Such is the viselike hold of the administrative state that Chief Justice John Roberts, dissenting in a 2013 judgment on a regulatory scheme of the Federal Communications Commission (FCC), wrote: “The administrative state ‘wields vast power and touches almost every aspect of daily life….’ The Framers could hardly have envisioned today’s ‘vast and varied federal bureaucracy’ and the authority administrative agencies now hold over our economic, social, and political activities.”
An example of the arbitrary power the administrative state wields are some of the rules agencies have framed for the Swampbuster provisions, passed by Congress in 1985, under which the U.S. Department of Agriculture (USDA) can deny benefits to farmers who do not voluntarily give up farming on wetlands. And who designates wetlands? It is the Natural Resources Conservation Service (NRCS), a federal agency of the USDA. Using Swampbuster, the USDA has come to regulate property it would otherwise not have been able to.
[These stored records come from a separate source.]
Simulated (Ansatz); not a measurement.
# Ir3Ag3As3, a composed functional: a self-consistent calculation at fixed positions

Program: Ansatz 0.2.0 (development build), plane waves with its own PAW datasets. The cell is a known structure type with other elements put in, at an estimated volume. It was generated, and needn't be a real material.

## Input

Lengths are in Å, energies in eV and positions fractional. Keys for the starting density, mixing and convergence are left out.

However, four recent Supreme Court decisions have reined in the administrative state. The court swept aside decades-old precedents to shift the balance of power from the agencies to the courts. The Swampbuster provisions and NRCS-framed rules, too – seen by many legal experts as violative of property rights and overly broad in implementation – have been challenged in two recent lawsuits. Though the courts have yet to decide on the Swampbuster lawsuits, the four Supreme Court decisions will likely have a strong bearing on the cases.